The reality is: the feelings and memories aren’t suddenly going away.
No matter how much we wish they would. No matter what we do.
We can do things to make ourselves less vulnerable to them and we can do things to diminish their intensity— and, yes, we can process them so they don’t affect us the same way anymore.
But they won’t suddenly go away because we want them to.
So: we need to find a way to be with them. To coexist with them.
We need to find a way to sit with and tolerate those feelings and memories, at last temporarily.
That requires patience. That requires realism and compassion and the willingness to allow those feelings and memories to exist— to not demand they go away or not exist.
It requires our willingness to not beat the sh*t out of ourselves for having those feelings and memories. Not that anybody reading this— or the person writing this— ever does that, right?
Right?
Among the things we want and need our trauma recovery to be, is realistic. And realistic trauma recovery does not indulge fantasies about sudden transformation.
The changes we make in our nervous and endocrine systems in trauma recovery will take time. That’s the reality.

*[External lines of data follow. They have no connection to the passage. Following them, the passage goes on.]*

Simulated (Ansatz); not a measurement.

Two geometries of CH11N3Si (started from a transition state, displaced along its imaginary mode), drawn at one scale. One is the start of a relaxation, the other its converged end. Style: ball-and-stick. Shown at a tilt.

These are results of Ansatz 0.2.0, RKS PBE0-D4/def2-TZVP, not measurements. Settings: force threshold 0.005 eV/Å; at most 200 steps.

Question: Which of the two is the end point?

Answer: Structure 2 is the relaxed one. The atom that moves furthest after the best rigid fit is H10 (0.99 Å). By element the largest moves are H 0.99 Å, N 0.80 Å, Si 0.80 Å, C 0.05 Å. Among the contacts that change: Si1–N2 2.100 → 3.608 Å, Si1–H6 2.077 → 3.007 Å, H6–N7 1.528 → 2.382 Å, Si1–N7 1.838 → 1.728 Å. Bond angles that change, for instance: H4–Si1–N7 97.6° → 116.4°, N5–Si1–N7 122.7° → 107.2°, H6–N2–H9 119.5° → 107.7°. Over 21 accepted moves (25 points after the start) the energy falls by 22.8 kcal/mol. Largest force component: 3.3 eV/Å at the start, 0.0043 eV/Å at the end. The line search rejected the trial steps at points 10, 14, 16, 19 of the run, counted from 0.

No, we don’t love those feelings and reactions and memories. And we don’t have to love them.
But we do have to accept that they exist. We do have to let them exist.
And we do have to commit to not attacking, shaming, rejecting, or abandoning the “parts” of ourselves that hold those feelings and memories.
I know— tall order.
But welcome to trauma recovery.
It always, always starts with acceptance. Accepting reality. Accepting what happened, happened.
Accepting that we do not have a choice about whether or not we’re trauma survivors— but we do have a choice whether to work our trauma recovery with patience, self compassion, and realism.
Those feelings and memories are not suddenly going away.
But we can work with them— if we’re not too busy denying and disowning them, or punishing the “parts” of ourselves that hold them.